When classified documents turned up in President Joe Biden’s former office, his Delaware home and the garage housing his Corvette, the political impact was predictable. Republicans gleefully accused Biden of the same offense that prompted the FBI to raid former President Donald Trump’s Florida estate last August.
The newly minted Republican chairmen of two House committees announced investigations of Biden — but not of Trump or former Vice President Mike Pence, who confessed that he too had found classified documents at home. Democrats lamented that Biden and his staff had squandered the moral high ground.
The differences between the cases are significant. Trump took hundreds of classified documents home; Biden a far smaller number, assuming no more turn up. Trump resisted returning documents to the government; Biden’s lawyers turned them in promptly. Trump appears to have held on to documents on purpose; Biden’s aides say his mistakes were inadvertent.
Still, the impact of the Biden documents is likely to extend beyond whataboutism and congressional hearings. Former prosecutors say the discoveries will make it more difficult for Jack Smith, the special prosecutor investigating Trump, to indict the former president for his Mar-a-Lago misdeeds.

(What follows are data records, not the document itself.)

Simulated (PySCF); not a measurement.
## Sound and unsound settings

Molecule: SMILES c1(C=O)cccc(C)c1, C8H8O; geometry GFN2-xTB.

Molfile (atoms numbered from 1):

“It complicates things,” warned Donald Ayer, who was a top Justice Department official in the George H.W. Bush administration. “It would take a tin ear for Jack Smith to bring an indictment on the Mar-a-Lago case anytime soon.”
In theory, perhaps, one investigation shouldn’t affect the other. But these aren’t run-of-the-mill cases. They involve a president, a former president and a former vice president — all three of whom appear to be running for president in 2024.
On a practical level, the Biden and Pence cases could make it harder to win a conviction against Trump — and that could make Smith, the special counsel, hesitate to bring an indictment.
Under Justice Department regulations, a prosecutor must consider whether the evidence in a case is strong enough to win conviction from a jury. The fact that Trump isn’t the only former officeholder who took classified documents home will matter.
“It will inevitably affect a jury; they’ll wonder why the government isn’t prosecuting Joe Biden,” said Paul Rosenzweig, another former Justice Department official. “A prosecutor doesn’t want to go to trial and lose.”
On a higher plane, Attorney General Merrick Garland wants to appear evenhanded — especially if a prosecutor he appointed is considering the unprecedented step of indicting a former president.
“We do not have different rules for Democrats or Republicans,” Garland said last week. “We apply the facts and the law in each case in a neutral, nonpartisan manner.”
That’s why he appointed a second special counsel, Robert K. Hur, to investigate the Biden documents.
But that didn’t solve the problem.
If Smith indicts Trump, but Hur does not indict Biden, Trump supporters will inevitably charge that a double standard is at work. Many of them will believe it.
It won’t be only dyed-in-the-wool Trumpists who are troubled. The spectacle of Biden’s Justice Department prosecuting his predecessor would discomfit many who don’t love Trump.
In an ideal world, both prosecutors could report their findings and explain their decisions at the same time, so the rest of us could compare the two cases side by side.
But the two special counsels are supposed to operate independently, without day-to-day supervision from the Justice Department. There’s no mechanism for them to coordinate their decisions.
“Neither special counsel will be in a position to explain how his decisions are consistent with the other’s,” Jack Goldsmith of Harvard Law School wrote last week in The New York Times. “Nor can the attorney general obviously do so, since the key decisions are formally out of his control.”
Even if the two special counsels wanted to report simultaneously, the timing of their cases may get in the way. The FBI has been investigating Trump’s Mar-a-Lago documents for almost a year. The investigation of Biden’s documents, by contrast, started only a few weeks ago.
Special counsels usually have the luxury of working without a fixed deadline. But it’s in the public interest to resolve these cases before voters begin choosing the candidates for the 2024 presidential election.
“The clock is ticking,” Rosenzweig noted. But in the Biden case, “Hur won’t be done before the fourth quarter of this year. It can’t be done any faster.”
Garland can’t control the prosecutors’ timing — at least not without violating the principle that they are intended to be independent of the attorney general.
But the two cases could still end up on his desk. So will the burden of explaining to Americans why the outcome was fair. If Garland hoped appointing special counsels would get him off the hook, it appears he guessed wrong.